Textbooks on an iPad

Yesterday, Apple introduced a new education initiative focused around the iPad. iBooks 2 now supports media rich textbooks, and iBooks Author, a new free Mac app, allows anyone to create glossy ebooks to be sold through their iBookstore. It occurred to me, looking over the company’s press materials, that “textbook” is a stodgy word that doesn’t really cover the kinds of books filmmakers and students really need. iBooks 2 and iBooks Author could completely change the landscape of film education.

In When the Shooting Stops … The Cutting Beings: A Film Editor’s Story by Ralph Rosenblum and Robert Karen, something weird happens in the fourth chapter. While explaining the immeasurable contributions of Soviet silent filmmakers like Dziga Vertov and Vsevolod Pudovkin, the authors devote six pages of text to describing the Odessa steps massacre in Sergei Eisenstein’s Battleship Potemkin.

The mob is bounding the steps in panic; they seem hardly able to grab each step ahead of them fast enough. Sometimes the camera moves alongside, sometimes it lets them pass. We see the flight from various angles; the pace of the cutting generates an awesome sense of fear. A glimpse of the white-jacketed soldiers moving down the steps in a rigid line, rifles braced, their long stark shadows advancing ahead of them. A volley is fired.

There is certainly some value to the editorializing Rosenblum and Karen bring to the table, like that bit about the editing generating “an awesome sense of fear.” Overall, however, it seems like it would be better to conserve pages and the reader’s time by sticking to analysis and letting the film speak for itself.

And that’s when I realized that in 1979, when the book was published, it wasn’t easy to get one’s hands on a copy of Potemkin, let alone have the ability to shuttle right into the Odessa bedlam. Today we have digital media coming out our ears. Not every film is universally accessible, but we’re getting there. Thanks to home video, streaming services and even the clipification of great works, students of cinema can assemble a fortress of knowledge in almost no time at all.

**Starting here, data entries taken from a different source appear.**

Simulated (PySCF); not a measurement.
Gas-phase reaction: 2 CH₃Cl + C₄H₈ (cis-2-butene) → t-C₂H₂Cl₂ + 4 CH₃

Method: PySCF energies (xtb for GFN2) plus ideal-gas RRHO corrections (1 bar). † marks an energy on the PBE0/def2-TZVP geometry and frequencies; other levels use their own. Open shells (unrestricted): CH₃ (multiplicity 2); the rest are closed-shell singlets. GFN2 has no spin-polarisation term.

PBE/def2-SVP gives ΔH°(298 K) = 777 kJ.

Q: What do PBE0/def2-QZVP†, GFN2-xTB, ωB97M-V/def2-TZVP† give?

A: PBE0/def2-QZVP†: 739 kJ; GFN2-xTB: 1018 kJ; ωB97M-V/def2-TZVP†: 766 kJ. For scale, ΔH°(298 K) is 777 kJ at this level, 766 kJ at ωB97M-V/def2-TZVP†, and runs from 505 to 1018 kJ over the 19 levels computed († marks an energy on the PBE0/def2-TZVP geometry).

But does unfettered access to cinematic history mean that new generations are educating themselves? I think there is a stop-gap here; students may have access but they can’t always connect the dots between what is taught and what is viewed. Worse, it’s almost impossible to filter through the noise of web search, tagging, fan-edits and other information-age problems.

A search for “that famous Russian steps scene” might bring you to Eisentein’s sequence, but in what context? Similarly, getting one’s hand on a disc of Potemkin would allow for a full screening, but how does one disseminate the importance of the scene? Again, what is the context?

I’d like to stop for a moment here and clarify what I mean when I say film education. I do not mean “people who go to film school.” Anyone with an interest in the subject and the patience to approach it from an academic standpoint can be a student of cinema.

Famously, the French New Wave filmmakers learned cinema by gobbling up anything that was playing on a screen near them. In his personal letters, a young François Truffaut is seen writing his dear friend Robert Lachenay with updates of the piles of movies he was consuming. That was film education for at least the first half of the medium’s existence.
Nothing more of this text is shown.